However, it works best if you can bias the FET's with DC values. I would also like to point out that the FET's in IC are way different than the IRF530's which another user simulated. Those are power FET's and completely different beasts from the FET's on an IC.

I have attached a simulation showing the setup you have now. The FET's are just ideal models, you would need to include the actual models into your sim. I plotted V-I (straight line implies linear resistance) on the right side, you can see it's not perfectly linear. This is because hooked up like that the FET acts as a square law device. VGS = VDS, the FET is in saturation, and:

$$ I_d = A*(V_{gs}-V_t)^2 $$

If you take the differential resistance as dV/dI:

$$ dI/dV = R_d = \frac{1}{2A(V_{gs}-V_t)} $$

So, quite non-linear.

square law rdiff

If instead you bias with a constant VGS, you can keep the FET in the "ohmic" or linear region. I didn't spend much time but you can see the idea from the simulations below.

some sims

If you bias with a DC source it looks a lot better. You will need to get the actual FET models for the fab you are using, and include them in your simulations. Check the V-I over your operating range and attempt to make it as linear as possible.
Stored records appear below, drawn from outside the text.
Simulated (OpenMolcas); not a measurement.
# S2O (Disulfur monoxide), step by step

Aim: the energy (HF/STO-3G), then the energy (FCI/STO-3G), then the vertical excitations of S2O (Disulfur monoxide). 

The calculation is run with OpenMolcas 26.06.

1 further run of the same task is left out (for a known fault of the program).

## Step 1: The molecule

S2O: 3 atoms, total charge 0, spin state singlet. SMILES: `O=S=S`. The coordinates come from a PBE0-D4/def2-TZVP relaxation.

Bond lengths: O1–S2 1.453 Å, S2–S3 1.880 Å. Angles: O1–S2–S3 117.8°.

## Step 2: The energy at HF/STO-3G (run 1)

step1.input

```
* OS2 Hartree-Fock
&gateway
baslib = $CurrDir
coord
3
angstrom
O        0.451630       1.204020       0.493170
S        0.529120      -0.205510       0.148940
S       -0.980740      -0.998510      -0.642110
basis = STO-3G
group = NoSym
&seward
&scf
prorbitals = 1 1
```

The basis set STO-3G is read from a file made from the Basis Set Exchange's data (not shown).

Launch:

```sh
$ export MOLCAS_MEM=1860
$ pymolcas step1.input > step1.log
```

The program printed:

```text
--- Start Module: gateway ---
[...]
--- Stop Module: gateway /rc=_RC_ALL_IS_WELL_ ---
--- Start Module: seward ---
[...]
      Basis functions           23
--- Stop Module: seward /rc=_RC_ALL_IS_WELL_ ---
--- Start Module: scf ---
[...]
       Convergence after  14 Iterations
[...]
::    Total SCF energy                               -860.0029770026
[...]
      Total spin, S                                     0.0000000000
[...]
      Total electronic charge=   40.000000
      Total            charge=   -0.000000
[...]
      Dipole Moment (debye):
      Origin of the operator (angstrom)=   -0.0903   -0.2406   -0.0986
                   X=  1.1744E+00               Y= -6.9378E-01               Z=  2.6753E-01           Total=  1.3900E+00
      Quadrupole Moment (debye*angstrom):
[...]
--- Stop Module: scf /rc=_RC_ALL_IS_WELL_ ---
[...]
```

If you can, combine a PMOS / NMOS w/ DC bias for a much more linear V-I curve, which means a near-constant R value. Since you are designing an IC you have control over the relative sizing of the NMOS/PMOS; play with this knob to help compensate better: very linear resistance

As I was thinking about it, if you can use a diode there is no reason you can't just produce a DC-ish voltage to bias the FET. For the cap, use another MOSFET gate with it's source/drain tied to ground (sometimes also ties S/D/G, the ground connection is through the substrate) check your design rules for which is preferred in your technology).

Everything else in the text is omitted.